Although attacks in this sector mirror those in other industries, the stakes are significantly higher. Multiple hacking groups currently have the capability to attack and compromise industrial control system environments. Phishing, malware and other attacks, if successful, can give hackers the credentials necessary to access power grids, oil wells, generators, and other sensitive control areas. Utility organizations in the US spend approximately 80 percent of budget on external suppliers, making third party attacks another major concern.
See a video: Power Engineering’s Rod Walton talks with Tom McDonnell, of Rockwell Automation, about power plant security during POWERGEN International 2019 in New Orleans.
Cyber threat actors will continue to penetrate critical infrastructure in the US. While this is partially due to the natural expansion of the Internet and IoT devices, it can also be attributed to a lack of robust security practices and employee training. However, a few simple steps can help these organizations avoid being implicated in breaches and outages.
Understanding which attack vectors most commonly affect energy utilities is the first step in helping to defend against them. The energy sector is known to be slow at updating infrastructure and process software, making it a prime target for DDoS and exploit attacks. Implementing good cyber hygiene by updating operating systems and applying patches immediately is integral to proactively safeguarding against compromise. Constantly monitoring for risk via open source threat intelligence can help organizations learn more about attack patterns and threat actors, which industries or companies are being targeted and whether criminals are in the planning stages of an attack before an incident occurs.

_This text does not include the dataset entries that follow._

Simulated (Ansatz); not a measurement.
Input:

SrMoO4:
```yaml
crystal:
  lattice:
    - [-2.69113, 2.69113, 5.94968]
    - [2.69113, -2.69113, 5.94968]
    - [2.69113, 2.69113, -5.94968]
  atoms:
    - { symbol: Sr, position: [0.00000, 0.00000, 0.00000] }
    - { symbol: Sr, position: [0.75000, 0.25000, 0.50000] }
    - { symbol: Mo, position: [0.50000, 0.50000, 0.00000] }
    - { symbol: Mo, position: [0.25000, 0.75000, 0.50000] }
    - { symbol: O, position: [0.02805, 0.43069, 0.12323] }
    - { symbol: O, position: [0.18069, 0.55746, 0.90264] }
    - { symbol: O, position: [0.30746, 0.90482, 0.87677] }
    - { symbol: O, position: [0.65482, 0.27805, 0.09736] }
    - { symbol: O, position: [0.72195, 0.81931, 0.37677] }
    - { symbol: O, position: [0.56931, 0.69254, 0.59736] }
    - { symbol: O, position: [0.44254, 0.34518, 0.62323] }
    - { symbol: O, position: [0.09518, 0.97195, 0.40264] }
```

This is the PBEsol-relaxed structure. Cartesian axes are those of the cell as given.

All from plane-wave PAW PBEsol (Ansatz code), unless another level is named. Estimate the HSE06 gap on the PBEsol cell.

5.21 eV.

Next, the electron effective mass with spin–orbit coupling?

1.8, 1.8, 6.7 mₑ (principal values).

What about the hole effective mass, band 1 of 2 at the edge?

Effective cybersecurity awareness training is another essential action that organizations can take to keep corporate users safe on the network. Teach employees to identify phishing, ransomware, social engineering, and other threats to keep information and accounts secure and mitigate the risk of a breach. For instance, attackers collect email addresses and strategically craft phishing emails that contain malicious links. Train employees to avoid clicking on unsolicited links and pop ups — especially on social media or from unknown sources — and to proactively report security suspected incidents. Additionally, restrict employees’ access to only the data and systems those individuals need to do their jobs. This limits the attack surface and can reduce damage and incident remediation costs should a breach occur.
Also important is reducing third-party risk by understanding vendors’ security posture. Evaluate suppliers and vendors before engaging them as part of the contract and throughout the relationship. Ask questions to identify their potential exposure areas, technical controls to data and systems, network segmentation practices and authentication tools used. After determining cybersecurity practices and enforcement capabilities a baseline can then be set for continuous partner monitoring, protecting sensitive data from unauthorized access that might result from gaps in extended parties’ and partners’ security infrastructure or from networks.
Like organizations everywhere, the energy sector is beset on all sides by a catalog of ever-evolving cyber threats and threat actors trying to gain access to their networks, each with the potential to expose ultra-sensitive data or bring critical infrastructure to a halt. While there’s no way to guarantee 100 percent safety from malicious threats or compromise, a strategic and holistic security approach is the only way to safeguard against them. By keeping informed of the latest security threats and maintaining visibility into their own and third parties’ infosecurity infrastructure along with maintaining a proactive cyber defense and a strong culture of cybersecurity awareness, organizations in the energy industry can prevent an attack from becoming a crisis.